In the parlance of our latest book, Master of Change, if we want to develop rugged and flexible kids who can navigate uncertainty, then we need to give kids the opportunity to be rugged and flexible and to navigate uncertainty. Kids need time and space for unsupervised play, full stop.
Overcoming What-If Syndrome
But what if the kids get hurt, scraped up, or worse yet, break a bone? What if a stranger abducts them? What if they get into an argument or a fight during a pickup basketball game?
Parents want to keep their kids safe. It’s an understandable motive. If you live in an area where crime is high, it may be worthwhile. (A big reason why public safety is so important: the deleterious effects on kids of truly unsafe neighborhoods are infinite and tragic.)
But in the vast majority of neighborhoods, much of that fear is overblown. Adults see threats everywhere because they get twenty daily alerts on the neighborhood or Facebook app that they would have been oblivious to a few years earlier. Adults don’t just hear about the kids at their local playground breaking a bone, but from parents across the country who they follow on social media.
The threats feel more salient because adults are constantly inundated with them. Te most scary, graphic, and dramatic rise to the top of the algorithm. The predictive brain does it’s job, turning up the dial on threats because they feel frequent and real. And yet almost all of the data shows it’s safer now than when kids were running around freely in the 1990s.
We’re in the midst of a youth and teen mental health crisis. Rates of depression, suicidal ideation, anxiety, self-harm, and loneliness are at all-time highs.
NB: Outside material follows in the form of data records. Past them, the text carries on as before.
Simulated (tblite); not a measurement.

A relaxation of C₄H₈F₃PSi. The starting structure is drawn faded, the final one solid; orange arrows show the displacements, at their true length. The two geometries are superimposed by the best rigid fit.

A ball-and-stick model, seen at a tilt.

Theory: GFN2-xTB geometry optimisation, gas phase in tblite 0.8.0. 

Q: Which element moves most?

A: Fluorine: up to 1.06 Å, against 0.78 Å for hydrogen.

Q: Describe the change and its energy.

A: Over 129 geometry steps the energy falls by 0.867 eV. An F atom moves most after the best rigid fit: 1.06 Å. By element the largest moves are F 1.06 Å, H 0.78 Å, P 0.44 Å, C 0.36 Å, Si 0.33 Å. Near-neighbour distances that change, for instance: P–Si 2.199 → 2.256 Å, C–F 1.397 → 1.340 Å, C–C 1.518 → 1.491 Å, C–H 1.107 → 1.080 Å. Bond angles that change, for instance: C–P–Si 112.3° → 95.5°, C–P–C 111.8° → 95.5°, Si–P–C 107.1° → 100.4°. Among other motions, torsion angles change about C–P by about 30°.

In our recent books, we’ve outlined how to develop resilience in both adults and youth. In order to be rugged and flexible you have to learn how to respond instead of react, how to understand your inner world as it meets the outer world, and how to confront challenges instead of avoid them. Unorganized and adult-free play is where kids develop these skills.
Play develops intrinsic motivation.
Intrinsic motivation emerges from a sense of autonomy, competency, and belonging.
Autonomy is about the freedom to explore, to feel like you are in charge of your pursuits. In the workplace, there’s no quicker way to kill motivation then to micromanage someone to death. Yet we’ve turned most of our kid’s play opportunities into micromanaged activities.
Belonging emerges from real connections and relationships. It requires a place where you get to be yourself and feel part of a group. Competency is where you get to get to seek out mastery and improve at a task for its own sake instead of for some accolade or trophy. Once again, unstructured play provides the perfect backdrop to develop each.
Play cultivates a broad emotional repertoire.
Conflict is inevitable. Play is where kids learn to interact with others under heightened emotions. Things can get heated out on the playground. Arguments break out over whether someone cheated or fouled too hard. But at younger ages, when left alone to figure it out, kids seldom end up in actual fights. Rather, they learn the importance of rules and how to see an issue through someone else’s lens. They learn how to turn down the emotional dial and not lose their cool.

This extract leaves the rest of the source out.